A new microchip wristband has been developed for festival goers to top up with money and use as a payment method. It’s being introduced at a few festivals this year, so cashless festivals could be closer than we think.
Hannah Jolliffe, Which? Conversation editor, wants to see a wristband roll-out:
Imagine you’re off to a festival this summer.
In ‘scenario one’ you can take a big wad of cash with you to keep you going in food and drink while you’re there – and possibly a credit or debit card if there are cash points on site.
In ‘scenario two’, there’s no need for cash. You can take a device that you’ve topped up with money in advance and use that to pay for everything. The festival is a cashless community.
Which would you choose? For me it’s a no-brainer. I’ve spent many a festival nervously clutching on to my bag as I scramble through the crowds, knowing there are some nimble-fingered punters ready to relieve me of my money. Reducing that risk has to be a good thing.
A new wristband, complete with personal microchip, has been developed to do exactly this. It’s being introduced at a few festivals this year, so scenario two could be closer than we think.
Yes, there are questions I’d like answered – how much information will the microchip be allowed to collect about me and who will have access to it, for example – although Glastonbury guru Michael Eavis’s reaction has already calmed my nerves on that point:
‘I don’t want to take people into a land they don’t want to go into. And using information about people, I wouldn’t be happy about that.’
And he did add that it ‘seems like an incredible system’ and he ‘might be tempted’ to use it.
Doomsayers are writing the invention off as ‘too commercial’, but I can’t see how using a wristband to pay for your five quid falafel is any more or less commercial than paying with money – it’s just a different method. And if it gets nicked? Ring up and cancel it – you can’t do that with cash.
Sarah Kidner, Which? Computing editor, wants to keep the free spirit of festivals alive:
Anyone who’s ever been to Glastonbury knows what a surprising, surreal and ultimately sensational experience it is. It’s also the perfect place to unplug from work, so-called real-life and become anonymous for a while.
Now, a new hi-tech wristband – complete with personal microchip – could make that anonymity a thing of the past. Maker Intellitix claims the wristband could help wipe out ticket touting and could also be used to buy goods on site.
I can see why Hannah argues that a cashless festival is a good idea, but what worries me is that the technology inside the wristband – Radio Frequency Identification or RFID – can be used for tracking goods and for storing personal information. Potentially, this could be fed back to festival organisers about what I’ve bought at the festival.

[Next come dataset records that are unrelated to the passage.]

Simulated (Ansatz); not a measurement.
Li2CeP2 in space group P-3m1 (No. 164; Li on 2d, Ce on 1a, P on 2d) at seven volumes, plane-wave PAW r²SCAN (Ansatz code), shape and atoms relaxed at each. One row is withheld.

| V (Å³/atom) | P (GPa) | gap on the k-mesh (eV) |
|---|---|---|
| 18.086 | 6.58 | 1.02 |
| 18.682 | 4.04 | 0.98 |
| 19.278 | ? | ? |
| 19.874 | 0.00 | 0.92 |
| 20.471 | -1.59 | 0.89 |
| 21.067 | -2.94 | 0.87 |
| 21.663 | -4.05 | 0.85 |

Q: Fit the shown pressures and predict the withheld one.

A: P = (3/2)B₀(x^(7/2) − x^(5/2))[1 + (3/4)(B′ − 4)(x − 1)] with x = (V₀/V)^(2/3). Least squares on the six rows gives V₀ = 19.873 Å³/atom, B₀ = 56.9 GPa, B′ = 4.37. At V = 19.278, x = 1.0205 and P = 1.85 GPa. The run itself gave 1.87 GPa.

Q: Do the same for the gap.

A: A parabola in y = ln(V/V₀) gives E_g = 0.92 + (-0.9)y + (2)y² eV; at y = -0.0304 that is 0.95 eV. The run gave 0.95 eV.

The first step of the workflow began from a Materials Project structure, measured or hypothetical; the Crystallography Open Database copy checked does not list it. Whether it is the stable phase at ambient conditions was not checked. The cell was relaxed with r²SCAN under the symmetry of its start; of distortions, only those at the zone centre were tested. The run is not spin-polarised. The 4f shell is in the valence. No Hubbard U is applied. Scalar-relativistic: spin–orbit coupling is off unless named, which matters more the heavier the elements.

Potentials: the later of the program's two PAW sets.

Based on last year’s Glastonbury, this would reveal a couple of late-night trips to the festival’s famous cider bus, and that I paid the princely sum of £3 for one slice of cheese on toast.
More worryingly it could track my movements about the site, the stages I’ve visited and the bands I like. What’s to stop them bombarding me with marketing about those bands or with messages to buy the obligatory Glastonbury T-shirt?
In the past 20 years I’ve attended three Glastonbury festivals, each one more commercial than the last, but for me these wristbands are a step too far.
Are you for or against hi-tech microchip wristbands at festivals?